After the Ledger-Enquirer published his name among the local elected officials having violated state ethics laws, Muscogee County Probate Court Judge Marc D'Antonio said he was as concerned as anyone.
He wasn't among the 53 percent (24 of 45) of local elected officials who filed required documents late or not at all in 2013, but he was among the 24 who had been assessed a late or non-filer fee since 2009, according to records kept by the Georgia Government Transparency and Campaign Finance Commission, formerly known as the Georgia Ethics Commission.
The problem was, D'Antonio said, he couldn't have filed the campaign contributions disclosure report the ethics commission listed as missing because he wasn't a candidate when the document was due March 31, 2012. His declaration of intention to accept campaign contributions was postmarked May 7, 2012, but the commission mistakenly logged the document as received on Feb. 10, 2012, instead of May 10, 2012, according to records D'Antonio shared with the Ledger-Enquirer.
After a week of phone calls and emails, D'Antonio finally has convinced the commission to correct its mistake and waive the $125 fee he was assessed.
Samantha Jenkins, the commission's education support specialist in charge of late fees, emailed D'Antonio on Monday and wrote that "the issues have been resolved" and his late filing fee was "inactivated due to data entry error. You are current with all of your filings."

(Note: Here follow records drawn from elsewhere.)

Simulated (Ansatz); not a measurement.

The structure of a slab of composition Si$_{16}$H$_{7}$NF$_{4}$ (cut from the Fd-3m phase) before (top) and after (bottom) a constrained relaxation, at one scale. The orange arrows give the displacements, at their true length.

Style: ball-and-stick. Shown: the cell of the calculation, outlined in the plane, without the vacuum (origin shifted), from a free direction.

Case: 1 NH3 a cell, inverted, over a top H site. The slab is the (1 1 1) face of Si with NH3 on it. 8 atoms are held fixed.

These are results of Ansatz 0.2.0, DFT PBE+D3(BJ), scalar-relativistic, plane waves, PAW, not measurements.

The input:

D'Antonio's discovery is another example of the commission's trouble enforcing the ethics laws through the statewide electronic reporting system that started in 2010. The Ledger-Enquirer's investigation found 24 local elected officials combined to be assessed $9,600 in late or non-filer fees since 2009 - but only $925 had been paid as of Dec. 22. Many of the officials in violations said they weren't notified of the filing deadlines or weren't notified they were assessed a late or non-filer fee.
D'Antonio is among them.
"Prior to reading the article," D'Antonio wrote in an email Friday to the commission, "I had no reason to believe I was in any way out of compliance with the ethics laws related to elected officials because I have always filed my disclosures within the required time frames and was never mailed the invoice."
The reporting system is expected to improve in 2014, when local elected officials may again file their reports with the local board, which will forward the information to the state database. Superior court judges, state legislators and the district attorney will continue to file directly to the state commission.
D'Antonio expressed relief Tuesday that the commission decided his case in his favor before the new year -- on a day he was busy officiating seven weddings - and that he won't have to deal with the statewide reporting system again.
"I'm obviously pleased they have resolved this," he said, "but I guess I'm looking forward to working with the folks locally."